Deinonychus antirrhopus

Exponential Growth

After the back and forth with Arnold Kling yesterday in this post I thought an additional post might be a good idea.

Arnold made a point that the prediction error was understated in my simple graph. This is true, as I simply graphed the actual data along with the estimated value of the data from a linear model and did not graph the predicted (future) values vs. actual future values (we can do this since it is a contrived example for purposes of demonstration).

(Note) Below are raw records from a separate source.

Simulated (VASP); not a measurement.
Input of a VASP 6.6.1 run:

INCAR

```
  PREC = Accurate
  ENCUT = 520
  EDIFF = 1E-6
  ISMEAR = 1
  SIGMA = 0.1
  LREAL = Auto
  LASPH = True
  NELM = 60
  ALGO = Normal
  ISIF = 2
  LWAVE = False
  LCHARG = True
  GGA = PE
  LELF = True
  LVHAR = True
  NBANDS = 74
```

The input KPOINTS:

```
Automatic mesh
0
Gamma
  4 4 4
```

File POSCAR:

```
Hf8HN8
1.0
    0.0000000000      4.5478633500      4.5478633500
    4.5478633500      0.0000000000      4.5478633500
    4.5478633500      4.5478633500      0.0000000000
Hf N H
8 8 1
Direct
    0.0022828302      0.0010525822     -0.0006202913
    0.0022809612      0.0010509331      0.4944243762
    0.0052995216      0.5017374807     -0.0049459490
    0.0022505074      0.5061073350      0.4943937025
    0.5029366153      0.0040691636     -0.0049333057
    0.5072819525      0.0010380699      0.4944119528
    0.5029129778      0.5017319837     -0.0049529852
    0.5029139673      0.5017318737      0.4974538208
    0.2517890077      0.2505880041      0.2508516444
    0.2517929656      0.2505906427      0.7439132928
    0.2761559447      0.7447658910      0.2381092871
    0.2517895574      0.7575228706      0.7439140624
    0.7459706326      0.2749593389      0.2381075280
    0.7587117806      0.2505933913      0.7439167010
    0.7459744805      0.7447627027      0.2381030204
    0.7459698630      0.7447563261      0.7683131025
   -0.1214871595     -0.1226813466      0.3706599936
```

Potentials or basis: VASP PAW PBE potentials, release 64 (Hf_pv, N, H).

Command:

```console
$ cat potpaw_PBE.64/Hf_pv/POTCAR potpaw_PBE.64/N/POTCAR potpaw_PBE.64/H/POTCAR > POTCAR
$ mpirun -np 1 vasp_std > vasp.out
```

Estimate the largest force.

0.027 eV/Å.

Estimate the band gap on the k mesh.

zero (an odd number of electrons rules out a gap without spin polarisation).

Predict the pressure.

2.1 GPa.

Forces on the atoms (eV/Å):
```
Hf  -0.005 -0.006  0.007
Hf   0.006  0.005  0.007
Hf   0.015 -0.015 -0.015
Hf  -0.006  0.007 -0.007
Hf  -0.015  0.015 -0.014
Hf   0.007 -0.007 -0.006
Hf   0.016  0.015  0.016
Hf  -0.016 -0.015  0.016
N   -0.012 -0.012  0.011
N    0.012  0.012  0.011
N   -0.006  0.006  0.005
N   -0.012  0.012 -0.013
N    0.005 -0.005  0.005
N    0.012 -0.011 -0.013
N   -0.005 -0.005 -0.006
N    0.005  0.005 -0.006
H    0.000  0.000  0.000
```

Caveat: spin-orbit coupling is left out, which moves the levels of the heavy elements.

The first chart shows the real danger of mistaking an exponential process with a linear one. The dark blue series is the actual data, the red series is the estimated historical values of the model. The green values are the predicted values due to the linear model. As we can see, the linear model provides a very decent fit to the historical data. For those who know somethings about statsitics/regression analysis, the adjusted R² is 0.92 which is a very good fit. But you can see that in terms of predictions the linear model does worse and worse with each additional increment in the explanatory variable. This highlights another pitfall that is easy to fall into with statistics, going for the high adjusted R². While this does mean your model does explain what happened historically, as we can see it is in no way a gaurantee that the model will explain the future well at all.

The difficulty is that you may not be able to tell you have an exponential process simply by looking at the data. The first 30 or so observations look pretty linear, especially when you throw in a random error terms as I did. So what do you do? Look at the residuals. The vertical bars represent the difference between what is observed and what was predicted in the historical data and the model. Notice that the residuals are mostly positive at the ends and negative in the middle. This systematic movement in the residuals indicates you are missing something with your simple linear model. Further, that you may have some problems with predicting future values of the process you are analyzing. The solid line in the graph is a third order polynomial to show that the residuals do indeed tend to follow a systematic pattern.

Now I would be remiss not to mention a word of caution. This analysis of the residuals does not say that you have an exponential process with certainty. What it says is that you have missed something. It could be a relevant variable, such as if the process you are analyzing has a cyclical component. Or it is possible you have mis-specified your model (which is the case here in this example--but we only know this because the example is contrived). Ideally, you should learn about whatever process you are analyzing, or if you don't have time to do that talk to somebody who has. This way you might get an idea for how you'd expect the data to behave (i.e., is it exponential, cyclical, linear, etc.). And always graph your data. It is much, much easier to see relationships between data when you graph it. Skipping the graphing stage will increase the likelihood of you doing something stupid.